"Coprime" and "Prime" Sound the Same — They Describe Completely Different Things

You read a problem that says "let a and b be coprime," you pattern-match on the sound of the word, and your brain quietly substitutes "let a and b be prime." Then the whole solution goes sideways. This is one of the most common vocabulary traps in early number theory, and it is worth spending a few minutes killing the confusion permanently.

Coprime (also called relatively prime or mutually prime) is a property of two numbers considered together. Prime is a property of one number on its own. They are different kinds of statements about different kinds of objects. Mistaking one for the other is like mistaking "tall" (a property of a person) for "taller than" (a relationship between two people).

The definitions side by side

Prime

An integer p > 1 is prime if its only positive divisors are 1 and p itself.

Coprime

Two integers a and b are coprime if \gcd(a, b) = 1 — that is, they share no positive common divisor other than 1.

Read the first definition: the input is a single number. You either are or are not prime.
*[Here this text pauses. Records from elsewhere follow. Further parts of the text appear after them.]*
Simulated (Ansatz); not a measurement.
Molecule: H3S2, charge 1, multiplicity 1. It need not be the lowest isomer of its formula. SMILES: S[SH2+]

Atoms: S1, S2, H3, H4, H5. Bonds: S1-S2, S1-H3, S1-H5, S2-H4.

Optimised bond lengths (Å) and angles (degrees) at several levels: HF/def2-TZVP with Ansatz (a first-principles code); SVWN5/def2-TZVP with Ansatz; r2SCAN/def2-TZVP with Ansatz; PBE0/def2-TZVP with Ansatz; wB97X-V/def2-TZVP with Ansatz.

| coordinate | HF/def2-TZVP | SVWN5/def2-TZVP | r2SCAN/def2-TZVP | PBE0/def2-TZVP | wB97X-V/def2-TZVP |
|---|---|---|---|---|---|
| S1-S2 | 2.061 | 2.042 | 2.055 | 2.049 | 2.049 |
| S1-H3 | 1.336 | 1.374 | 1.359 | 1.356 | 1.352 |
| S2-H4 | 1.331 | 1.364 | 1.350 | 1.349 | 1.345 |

Read the second: the input is a pair of numbers. The question "is 8 coprime?" is not even well-formed — coprime to what?

The sharpest example

Take a = 8 and b = 9.

8 = 2^3. Is 8 prime? No — it has divisors 1, 2, 4, 8. It is composite.
9 = 3^2. Is 9 prime? No — it has divisors 1, 3, 9. It is composite.
Are 8 and 9 coprime? Yes — they share no prime factor (one is all 2s, the other all 3s), so \gcd(8, 9) = 1.

Two composite numbers, coprime to each other. This example alone proves the two concepts live in different universes.

Why the names sound so similar

The word coprime was chosen because of a useful fact: if a and b are coprime, they behave like primes toward each other in the arithmetic identity

\gcd(a, b) \cdot \operatorname{lcm}(a, b) = a \cdot b.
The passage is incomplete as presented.